We apply this hook program for the getpid benchmark program used in Section 3.2 and we observed 2703 ns for each getpid system call invocation; this number includes the time for the kernel-space getpid system call execution, which is 74 ns on our hardware, therefore, we see the hook overhead of Intel PIN is 2629 ns.
We found that, compared to the overhead of zpoline (41 ns shown in Table 1), Intel PIN's overhead is substantially higher.
Context: for reducing the nop overhead in the trampoline code, anonymous reviewer C had proposed to employ the virtual addresses corresponding to deprecated system calls such as epoll_ctl_old and epoll_wait_old for putting short jump rather than nop.
For the experimentation, we have added the following lines in setup_trampoline() to embed a short jump at address 214 (NR_epoll_ctl_old) and 215 (NR_epoll_wait_old); thanks to this approach, we could skip 127 nops (the range of a short jump is -128 to +127 according to the CPU implementation).

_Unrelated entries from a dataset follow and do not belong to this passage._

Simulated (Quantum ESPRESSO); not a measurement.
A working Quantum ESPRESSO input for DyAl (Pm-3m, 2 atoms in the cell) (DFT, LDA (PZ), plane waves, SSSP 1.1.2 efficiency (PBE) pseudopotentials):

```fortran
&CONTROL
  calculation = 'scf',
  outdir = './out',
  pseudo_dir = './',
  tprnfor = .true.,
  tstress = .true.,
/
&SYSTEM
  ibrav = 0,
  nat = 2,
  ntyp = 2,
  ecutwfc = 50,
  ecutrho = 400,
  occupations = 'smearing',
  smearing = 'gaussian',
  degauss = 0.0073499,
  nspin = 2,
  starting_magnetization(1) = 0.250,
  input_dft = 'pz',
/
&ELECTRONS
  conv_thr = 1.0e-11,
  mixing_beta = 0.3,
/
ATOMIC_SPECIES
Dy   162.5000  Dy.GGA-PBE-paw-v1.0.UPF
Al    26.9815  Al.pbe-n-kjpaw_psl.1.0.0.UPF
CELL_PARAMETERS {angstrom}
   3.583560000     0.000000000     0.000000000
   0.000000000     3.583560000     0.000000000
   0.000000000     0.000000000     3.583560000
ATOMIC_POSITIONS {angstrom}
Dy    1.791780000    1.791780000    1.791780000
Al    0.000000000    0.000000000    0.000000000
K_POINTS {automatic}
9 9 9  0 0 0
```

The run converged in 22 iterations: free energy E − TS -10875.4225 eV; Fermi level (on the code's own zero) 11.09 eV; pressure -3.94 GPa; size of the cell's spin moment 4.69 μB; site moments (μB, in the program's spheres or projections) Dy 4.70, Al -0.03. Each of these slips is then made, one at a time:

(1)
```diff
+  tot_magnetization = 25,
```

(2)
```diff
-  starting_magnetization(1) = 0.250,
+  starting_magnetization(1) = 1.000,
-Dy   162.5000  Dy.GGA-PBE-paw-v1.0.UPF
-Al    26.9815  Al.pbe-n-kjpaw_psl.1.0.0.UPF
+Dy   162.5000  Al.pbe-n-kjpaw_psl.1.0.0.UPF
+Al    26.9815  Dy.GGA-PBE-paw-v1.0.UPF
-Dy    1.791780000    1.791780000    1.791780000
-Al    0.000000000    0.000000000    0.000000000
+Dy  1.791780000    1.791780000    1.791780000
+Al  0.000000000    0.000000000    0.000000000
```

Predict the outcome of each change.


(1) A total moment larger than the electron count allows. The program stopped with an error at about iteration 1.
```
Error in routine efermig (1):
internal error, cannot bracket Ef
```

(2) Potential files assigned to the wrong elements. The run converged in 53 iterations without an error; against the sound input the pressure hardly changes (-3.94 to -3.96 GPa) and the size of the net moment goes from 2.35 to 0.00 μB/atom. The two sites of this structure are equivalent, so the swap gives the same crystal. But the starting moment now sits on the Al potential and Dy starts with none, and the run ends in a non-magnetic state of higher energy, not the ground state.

((uint8_t *) mem)[NR_syscalls + 0xb] = 0xff;
((uint8_t *) mem)[NR_syscalls + 0xc] = 0xe0;
+ // optimization introduced by reviewer C
+ ((uint8_t *) mem)[214 /* __NR_epoll_ctl_old */] = 0xeb; /* short jmp */
+ ((uint8_t *) mem)[215 /* __NR_epoll_wait_old */] = 127; /* range of a short jmp : -128 ~ +127 */
+
/*
* mprotect(PROT_EXEC without PROT_READ), executed
We run the same experiment done in Section 3.2 for Table 1, and observed 31 ns as the result; this means the proposed approach reduces the overhead by 24% compared to our zpoline result 41 ns.
We would like to thank anonymous reviewer C for bringing up this idea.
For the implementation used in the experiments, we have statically set the number of nops as 512.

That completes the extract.